The accident fouled 400 km of beaches and shoreline, crippled local industries including fishing, tourism and salt production and killed tens of thousands of seabirds.

The case finally came to trial in February 2007, just as Total announced record annual profits of 12 billion euros.

Before the ruling, civil parties had been demanding up to 1 billion euros in damages.


MURKY WORLD

The Erika trial was one of the biggest environmental cases to come to court in France, encouraging hopes among green groups that polluters would be held accountable for damage to the natural world as well as to business and economic interests.
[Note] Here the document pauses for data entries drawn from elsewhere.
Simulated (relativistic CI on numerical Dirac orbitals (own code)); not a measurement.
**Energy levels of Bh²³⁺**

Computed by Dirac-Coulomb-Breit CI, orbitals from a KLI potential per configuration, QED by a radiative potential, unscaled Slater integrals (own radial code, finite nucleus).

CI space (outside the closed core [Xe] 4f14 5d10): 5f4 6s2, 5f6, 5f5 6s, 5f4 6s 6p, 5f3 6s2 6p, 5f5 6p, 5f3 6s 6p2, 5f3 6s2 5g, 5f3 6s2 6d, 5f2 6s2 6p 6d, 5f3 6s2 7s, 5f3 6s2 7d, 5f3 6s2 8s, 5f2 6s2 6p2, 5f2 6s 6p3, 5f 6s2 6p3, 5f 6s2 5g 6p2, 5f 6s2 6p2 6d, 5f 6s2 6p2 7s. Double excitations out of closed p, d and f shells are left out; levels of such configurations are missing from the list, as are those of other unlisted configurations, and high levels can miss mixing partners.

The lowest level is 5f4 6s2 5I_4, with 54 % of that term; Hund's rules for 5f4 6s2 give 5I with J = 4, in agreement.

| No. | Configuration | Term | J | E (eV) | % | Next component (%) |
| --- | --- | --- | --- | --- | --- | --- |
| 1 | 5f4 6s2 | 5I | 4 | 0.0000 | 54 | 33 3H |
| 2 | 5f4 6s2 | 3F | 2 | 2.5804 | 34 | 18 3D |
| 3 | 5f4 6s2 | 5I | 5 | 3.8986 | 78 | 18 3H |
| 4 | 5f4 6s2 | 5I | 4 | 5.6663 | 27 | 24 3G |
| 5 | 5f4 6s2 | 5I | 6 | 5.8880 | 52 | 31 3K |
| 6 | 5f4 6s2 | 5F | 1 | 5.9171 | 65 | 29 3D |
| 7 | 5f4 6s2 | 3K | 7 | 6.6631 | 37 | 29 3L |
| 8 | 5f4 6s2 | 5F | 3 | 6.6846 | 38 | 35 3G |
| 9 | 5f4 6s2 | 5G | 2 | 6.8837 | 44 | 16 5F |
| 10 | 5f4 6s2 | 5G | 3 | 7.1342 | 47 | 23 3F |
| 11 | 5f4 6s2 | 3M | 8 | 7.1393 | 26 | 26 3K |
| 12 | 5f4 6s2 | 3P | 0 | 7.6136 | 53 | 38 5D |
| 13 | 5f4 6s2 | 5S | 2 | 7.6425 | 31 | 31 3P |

The ruling recognised that a polluter could be liable for the ecological damage caused by oil spills, although Greenpeace lawyer Alexandre Faros said the principle needed clarification.

"It's the beginnings of a recognition of a principle whose outline will have to be defined much more clearly in international law, in my opinion," he said.

Total said it chartered the ship in good faith, relying on documentation certifying it as seaworthy and only learned that its internal structures were corroded after the accident.

"All the oil companies are going to have to get round a table to work out what the consequences are," Total's lawyer Daniel Soulez-Lariviere told reporters after the verdict.

"Everyone's going to applaud. Whether it's just, I say no," he said. "Whether it's a judgment in the general interest, I don't think so," he said.

The trial lifted the lid on a murky world of offshore- registered tankers and labyrinthine ownership arrangements that made it difficult to establish responsibility for the disaster.

Total was accused of marine pollution, failing to take measures to prevent the pollution and complicity in endangering human life, a charge of which it was found not guilty.